Now available for KindleNook iBooks
Audible audiobook



Also available for Kindle or Nook in the UK, where Twist was previously published as Honour the Dead.

International Kindles
     


Watch an interview with Steven about O. Henry

Read an interview, excerpt & review in
The Austin Chronicle

Visit Steven’s Texas links



An interview
with Steven Saylor about
A TWIST AT THE END

A TWIST AT THE END is based on actual events. How did you first find out about these crimes?

About eight years ago, on a visit home to Austin — I’m originally from Texas but I live mostly in California now — I came across a brief reference in a coffee table book called Austin: An Illustrated History. It was only a few lines in a year-by-year chronology. “Christmas Day, 1885: Austinites awake to discover two more women butchered to death, ending a series of nighttime murders in which eight victims, seven of them females, were killed. The murders were never solved.”

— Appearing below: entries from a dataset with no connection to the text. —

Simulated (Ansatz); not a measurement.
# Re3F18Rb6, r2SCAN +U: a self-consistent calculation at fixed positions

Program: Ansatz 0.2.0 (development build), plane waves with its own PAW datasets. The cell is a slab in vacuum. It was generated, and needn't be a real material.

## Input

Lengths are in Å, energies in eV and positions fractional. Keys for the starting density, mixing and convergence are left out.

I thought: A serial murder, in Austin, predating Jack the Ripper by two years? I had to know more. So the next day I headed for the archives at the Austin History Center and started going through the microfiche of old newspapers. When I found a headline that read “Blood! Blood! Blood!” I was hooked. I knew at that moment that I was going to write a novel about these killings, even though I had no idea how big the story actually was. As it turned out, the deeper I went into the research, the more amazing the story became — there’s not only murder, but police corruption, political hypocrisy, prostitution, and a scandalous trial. I had to do all my research from scratch, consulting original sources and court records, because there’s never been a history written about these murders and their aftermath.

Why O. Henry for a hero?

I chose Will Porter — who later became famous as the writer O. Henry — because he was a young man living in Austin at the time. It’s Porter who actually coined the phrase “Servant Girl Annihilators” to tag the unknown killers. His role in the book is largely fictional, but the details of the murders and the trials are absolutely true to history.

So the novel is a mixture of fact and fiction?

In the Author’s Note at the end of the book, I’ve tried to be very clear about what’s fact and what’s fiction and how the two are blended.

What about Senate Bill 79, an act of the Texas Legislature which comes up in the novel?

That’s a completely authentic detail that came out of the research. It surprises everyone — a move to enact affirmative action for women, in Texas, in 1885? And the arguments pro and con were exactly the same arguments that we hear today, more than a hundred years later. The politicians defending the status quo quoted from the Bible regarding a woman’s place, and warned that if such privileges were extended to women, the next thing you know, Blacks would demand the same thing! But the bill very nearly became law. The debates over Senate Bill 79 certainly exploded some of my preconceptions about Texas in 1885.

Regarding women, you paint a vivid portrait of the sculptor Elisabet Ney, who had once been famous in Europe but in 1885 was living in obscurity in a Texas backwater the locals called Six-Shooter Junction. Was she a real person?

Very real. Elisabet Ney is fairly well-known in the Texas because she was the state’s first world-class artist — she sculpted Sam Houston and Steven F. Austin for the State Capitol. Before she came to Texas, she was in great demand in Europe, where she sculpted some of the most famous men of the age, like Garibaldi and Bismarck and Ludwig the Mad. She plays a small but key role in the story.

There are some other startling details - a scandal over racism and police violence that might remind readers of the Rodney King incident, and an incident at the big trial toward the end of the book that has echoes of “If it does not fit, you must acquit.”

Again, these things came straight from the research. I wouldn’t have dared to make them up!

A number of the Black characters encounter something called a dog ghost, which may or may not be a supernatural apparition. Where did that come from?

We don’t know nearly as much as we should about the lives of Blacks in Texas at this time, but we’re very fortunate to have the research of a Black folklorist named J. Mason Brewer who taught at the University of Texas and who specialized in recording the oral folk tales of Blacks in Texas. The dog ghost figures largely in these tales — it has the appearance of a dog and may be quite fearsome, but it’s usually the ghost of a departed loved one who’s come back to help the living. And the Black people of Austin in 1885 need all the help they can get.

Your previous novels have all been set in ancient Rome. What was it like to change your focus to Austin, Texas, in 1885?

To be frank, at first I had misgivings. I felt I’d become rather spoiled, working with the incredible material and larger-than-life figures who tower over the crumbling Roman Republic of the 1st Century B.C. — Julius Caesar, Pompey, Cicero, Cleopatra. But as I delved deeper and deeper into the research, the story of the Servant Girl Annihilators and their victims loomed larger and larger to me, until it seemed truly epic. And yet we know so many intimate details about these people, how they lived and how they died. Sometimes the people in this book felt so close to me, I could almost touch them.